Izamal Evening & Day

After helping me find a hotel, Rob Mosser kindly drove me around a bit to get my bearings then dropped me on town and drove off. I had a couple of Panuchos at a small shop where a couple from Belgium were having beer. They left shortly and I dined alone at the outdoor table.

Stomach full, I walked the 5 blocks or so to the pyramid Kinich Kak Mo built for the Maya Sun God. I started climbing it from street level and found myself on a plateau. I walked around to see the view and to my surprise saw a pyramid not far away. I had only climbed the base, and walked part of it’s over 2 acres (700,000 cubic meters.)

I still had the actual pyramid to view and climb. I read the pyramid is 10 levels high but didn’t count.


It was getting dark and I didn’t want to be having to come down alone in the dark. Happily a couple waited for me at the bottom and I climbed all the way down with company.

Rob saw me in town and stopped to talk then invited me to dinner at his favorite place, Muul Restaurant. I finally had Mayan lime soup. I must learn its proper name. (Soupa de limon?) It was a broth with shredded chicken, a lime slice and I don’t recall what else. Apparently the an ancient Mayans knew the heath values of chicken soup too.

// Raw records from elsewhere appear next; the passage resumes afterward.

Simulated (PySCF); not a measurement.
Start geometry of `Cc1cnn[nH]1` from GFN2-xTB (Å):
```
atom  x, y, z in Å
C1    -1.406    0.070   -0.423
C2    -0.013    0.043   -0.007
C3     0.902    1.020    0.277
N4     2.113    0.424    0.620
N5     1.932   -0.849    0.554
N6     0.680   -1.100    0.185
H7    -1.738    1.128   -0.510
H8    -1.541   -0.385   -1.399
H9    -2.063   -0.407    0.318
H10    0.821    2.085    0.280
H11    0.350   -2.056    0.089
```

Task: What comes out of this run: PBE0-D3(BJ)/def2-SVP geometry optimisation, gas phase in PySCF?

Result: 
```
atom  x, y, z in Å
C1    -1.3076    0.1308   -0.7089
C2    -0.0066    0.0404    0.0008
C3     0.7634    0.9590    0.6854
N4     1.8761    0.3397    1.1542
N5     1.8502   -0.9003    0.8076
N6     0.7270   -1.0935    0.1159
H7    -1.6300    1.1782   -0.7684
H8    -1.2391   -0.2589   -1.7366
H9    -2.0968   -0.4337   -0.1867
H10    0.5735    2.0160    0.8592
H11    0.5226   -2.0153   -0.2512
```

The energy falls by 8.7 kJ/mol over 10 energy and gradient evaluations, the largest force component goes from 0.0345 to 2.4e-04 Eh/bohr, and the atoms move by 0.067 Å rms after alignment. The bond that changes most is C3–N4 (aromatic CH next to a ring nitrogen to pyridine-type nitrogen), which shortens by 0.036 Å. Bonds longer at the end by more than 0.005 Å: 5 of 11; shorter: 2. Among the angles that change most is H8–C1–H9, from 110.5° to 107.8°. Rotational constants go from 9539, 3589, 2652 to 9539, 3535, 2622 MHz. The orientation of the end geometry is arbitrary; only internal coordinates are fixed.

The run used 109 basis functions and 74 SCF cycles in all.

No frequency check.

Waking up in Izmal, I enjoyed dressing in an air conditioned room after a good sleep and mediocre shower in a clean bathroom.

I walked to the town center, dropped my backpack off with Wahchine at Muul Restaurant per Rob’s arrangement for me. I then set off down the street beside the restaurant to go to the Izamal xx pyramid and to check the 2nd bus station. As I walked, a man driving one of the horse buggies stopped. Asking 150pesos for the 30 minute tour, I agreed to 100. (I gave him $10 after.) It felt decadent to ride but it was nice to be off my feet.

On the tour we passed the bus station because it is at Parque de Madre so he stopped at the ticket office for me. The next bus is At 2:30 and it is 130 pesos. I will need change.

Back in town I walked thru the church quickly, then found the credit union to change $30.

Then I asked Wachine is I could order just one Panucho instead of this plate of 3 and half (media) of the Guacamole. Happily, he said yes. I write this page as I sit on the town square in the fresh air but out of the sun, watching and listening to life going by. (I am also on the lookout for tourists as I wish to find a car ride to Cancun. 5 hours on the bus without a bathroom is not appealing. But I am not having any luck seeing tourists today, except the big tour bus .)

My lunch, as last night’s dinner with Rob, was great and I recommend this place.
Muul Restaurant
El Savor do los Mayas
With each meal they automatically brought chips with 2 dips: one of beams, but the other of ground Pumkin Seeds called Silquipat. I love the latter.
The Guacamole is fresh. They easily made it without Cilantro for me. (35 pesos for a large plate.)
The Panucho is a tortilla under a smear of beans then a lot of high appearing quality shredded white meat chicken. On it is tomato, lettuce, onion, and beet. (45 pesos for 3) My meal came to 30 pesos without a beverage. (i had just picked up a 1l bottle of cold water for 6 pesos at a nearby market.) After eating in more common local venues, it is very nice to eat in a more elegant place where even the bathroom is truly beautiful). The prices are very reasonable too. And I enjoyed Wachine and the other staff.

Now I am at the bus station closest to town center awaiting the bus to Cancun (130 pesos). Again, I am the only foreigner on the bus. I saw the same couple from the pyramid as I ate – and not another tourist today. Izamal is a day trip for most people and a destination at which to stay resort style with a rented car for others. I wish I had picked up a book to read. The iPhone is useless for reading without Internet. 5 hours with nothing to read. What a waste that is because for 20 years I have mourned having time to read.

The bus arrived and departed for Cancun quickly. I zipped up the backpack straps and carried my pack onto the bus taking the first seat on the non-driver’s side so i can have leg room and a view. My pack is on the floor in front of the seat beside me. Space permitting and with a stop in Villadolid I am more comfortable having it on the bus.

The bus has the same plush seats as the last two but no television and no music. We are on flat open land with low brown plants and sometimes trees. I can hear the wind as we speed through it on our narrow 2- lane country road. We slow down considerably to pass approaching cars. And now, 1/2 hour later, we are in a town and our first passenger, a woman with bags, gets off.